Crackberry addicts are 60% more likely to visit Apple Inc.’s Web site – presumably to peruse the new 3G iPhone’s features – than owners of other handsets, a survey of United States consumers by Compete Inc. found.
The next likeliest, in descending order, are owners of Palm Inc., Motorola Inc. and Nokia Corp. devices.
Because Research In Motion Ltd. and Palm devices are exclusively smartphones, the segment in which iPhone plays, they are the likeliest companies to suffer from 3G iPhone sales, according to Elaine Warner, director of client services at Compete.
In contrast, Motorola and Nokia sell broad portfolios of devices and thus just a portion of owners of devices by those companies are likely to express interest in the iPhone.

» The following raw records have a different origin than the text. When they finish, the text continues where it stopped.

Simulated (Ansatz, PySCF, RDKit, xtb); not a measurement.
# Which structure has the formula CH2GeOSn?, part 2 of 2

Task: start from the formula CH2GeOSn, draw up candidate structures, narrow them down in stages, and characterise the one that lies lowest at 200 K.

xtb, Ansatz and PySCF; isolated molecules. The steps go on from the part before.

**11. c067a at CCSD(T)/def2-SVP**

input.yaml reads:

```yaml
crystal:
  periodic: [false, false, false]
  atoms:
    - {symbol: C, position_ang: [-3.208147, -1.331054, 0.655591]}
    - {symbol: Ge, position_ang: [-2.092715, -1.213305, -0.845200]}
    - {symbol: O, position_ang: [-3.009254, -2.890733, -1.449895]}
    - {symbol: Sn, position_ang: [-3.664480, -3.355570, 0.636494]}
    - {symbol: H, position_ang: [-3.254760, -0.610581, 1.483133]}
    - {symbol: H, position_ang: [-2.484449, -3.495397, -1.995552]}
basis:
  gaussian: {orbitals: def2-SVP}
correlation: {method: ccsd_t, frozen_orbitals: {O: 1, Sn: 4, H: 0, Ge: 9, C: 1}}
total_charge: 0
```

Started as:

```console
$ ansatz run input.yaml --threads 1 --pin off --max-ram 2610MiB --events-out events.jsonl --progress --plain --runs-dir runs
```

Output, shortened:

But Compete will do post-iPhone launch research to see if interest in the new, 3G iPhone translates into pain at those smartphone vendors, Warner said.
The conventional wisdom in the industry is that RIM’s new Bold device will be positioned to appeal broadly to consumers, not just enterprise users, Warner said. Industry analysts, she said, predict a “collision course” between the new iPhone and RIM’s new Bold. But in a recent presentation by RIM, she said, RIM placed emphasis on Bold as an enterprise device.
As RIM combines consumer-friendly design and multimedia features with its traditional enterprise productivity tools, however, the company may have the flexibility to position the device as it sees fit – depending on the market’s reaction to the new iPhone, according to Warner.
One feature of the upcoming Bold, lacking in the new iPhone, is a program by DataViz that allows collaborative editing of Microsoft Corp. documents, Warner said. The Bold is anticipated to launch in the second half of this year.
In the bigger picture, Compete expects fewer subscribers to churn for the 3G iPhone, because 85% of “pre-churners” (current customers of one carrier checking out another carrier’s offerings) still have at least six months left on their contracts.
“It’s hard to believe that they’ll jump ship,” Warner said, due to early termination fees.
Warner attributes the significant churn after last year’s initial iPhone launch to swarming by Apple fans.
“This (new) iPhone is drawing a more mainstream consumer and the churn we expect will be more in-line with typical industry trends,” Warner said.